National Security: the focus turns to UK public markets

After the introduction of the National Security and Investment Act 2021 to address foreign investment in the UK, it is now the turn of equity listings and admissions to the UK public markets to be scrutinised through the lens of national security. 

A consultation, published on 7 June, by HM Treasury, proposes a new standalone power for the Government to block a listing in the UK which it considers could be detrimental to national security. For example, the Government sees the potential for a listing on UK markets to be used to raise capital for purposes that would enhance the capabilities of hostile actors.

Further detail will be needed to flesh out some of the proposals so further consultations are likely before any new power becomes effective.

Key proposals

  • Specific disclosure requirements regarding, the issuer, business overview, management, major shareholders and the relevant offer
  • Early disclosure/pre-clearance option
  • No challenge to existing listings
  • No impact on secondary trading


This consultation stems from the 2019 Economic Crime Plan and addresses the “remote but possible” scenarios where a company listing in the UK could be detrimental to national security. 

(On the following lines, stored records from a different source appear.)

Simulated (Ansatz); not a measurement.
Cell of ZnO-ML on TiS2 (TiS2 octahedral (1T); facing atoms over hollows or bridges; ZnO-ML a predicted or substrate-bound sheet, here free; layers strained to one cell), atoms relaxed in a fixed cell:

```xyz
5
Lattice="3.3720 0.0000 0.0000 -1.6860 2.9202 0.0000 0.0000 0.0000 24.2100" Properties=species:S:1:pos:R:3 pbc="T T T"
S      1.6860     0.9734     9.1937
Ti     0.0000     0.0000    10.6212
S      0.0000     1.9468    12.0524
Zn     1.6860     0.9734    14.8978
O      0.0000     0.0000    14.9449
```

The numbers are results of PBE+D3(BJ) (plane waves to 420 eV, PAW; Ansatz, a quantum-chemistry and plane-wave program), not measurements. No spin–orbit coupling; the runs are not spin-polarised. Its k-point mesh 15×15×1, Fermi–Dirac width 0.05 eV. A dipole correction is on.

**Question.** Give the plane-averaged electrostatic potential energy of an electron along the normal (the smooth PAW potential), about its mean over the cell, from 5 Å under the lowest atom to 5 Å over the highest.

The consultation highlights the measures that are already in place to prevent some listings going ahead (for example the power of the FCA under the Financial Services and Markets Act 2000 to block listings that would be detrimental to investors), and to tackle economic crime. However, HM Treasury’s view is that these current measures are insufficient and it would not be appropriate to delegate responsibility for national security to the FCA. As a result, the consultation proposes a standalone power to block listings where there is a threat to national security.

Disclosure requirements

The consultation envisages a vetting process alongside, or ahead of, the listing (or admission) application process. This would involve disclosures that the Government hopes will require minimal additional action from prospective issuers, given  the likelihood of issuers having to make the disclosures as part of the listing process, especially if a prospectus is required.

 However, it is recognised that some issuers may use exemptions from the prospectus requirement to legitimately reduce regulatory requirements and views on the additional disclosure burden are explicitly welcomed, particularly from smaller companies (and those who work with them) who could feel more of an impact.

Views on the timing of the disclosure are also sought and the consultation appreciates that some issuers may value the opportunity to submit the information for a pre-clearance at the stage when they have appointed a sponsor or nominated adviser.

The disclosure requirements are as follows:

Information about the issuer

  • legal and commercial name
  • place of registration 
  • country of incorporation

Business overview

  • the nature of the issuer’s operations and its principal activities
  • the principal markets in which the issuer competes 
  • a description of the group and the issuer’s position within the group (if applicable) 
  • the issuer’s subsidiaries, including name, country of incorporation, the proportion of ownership interest held and, if different, the proportion of voting power held (if applicable)


  • names and functions within the issuer of the following persons and an indication of the principal activities performed by them outside the issuer where these are significant with respect to the issuer:
    • members of administrative, management or supervisory bodies
    • partners with unlimited liability in the case of a limited partnership
    • founders, if the issuer has been established for fewer than 5 years 
    • any senior manager relevant to establishing that the issuer has the appropriate expertise and experience 
  • names of companies and partnerships where those persons have been a member of the administrative, management or supervisory bodies or partner at any time in the previous 5 years 
  • details of convictions in relation to fraudulent offences for at least the previous 5 years
  • details of any official public incrimination and/or sanctions involving such persons by statutory or regulatory authorities

Major shareholders

To the extent known to the issuer:

  • the name of any person, other than a member of management, who directly or indirectly has an interest in the issuer’s capital or voting rights which is notifiable under the issuer’s national law 
  • details of any official public incrimination and/or sanctions involving such persons
  • whether the issuer is directly or indirectly owned or controlled and by whom, the nature of such control and the measures put in place to ensure that such control is not abused.

The offer

  • reasons for the offer and the estimated net amount of the proceeds broken into each principal intended use and presented in order of priority of such uses.


The consultation proposes that the power would apply to:

  • shares, securities representing equity such as global depositary receipts, and convertible securities;
  • regulated markets and multilateral trading facilities (including for example the SME Growth Markets or the Aquis Exchange) that allow primary equity listings; and
  • initial public offerings and non-traditional listings structures, such as introductions and special purpose acquisition companies.

The Government is not proposing to include listed debt securities within the scope of the power (beyond the convertible securities already included). However, views are explicitly sought on whether this is the correct approach and including debt securities may be considered as the policy develops.

The proposed power would not extend to delisting companies which have already listed so, unlike the National Security and investment Act 2021, the power would not operate retrospectively.

Next steps

The consultation closes on 27 August but does not indicate any timeline for the Government’s response. However, the Government expects further technical consultations to be published as the power is developed.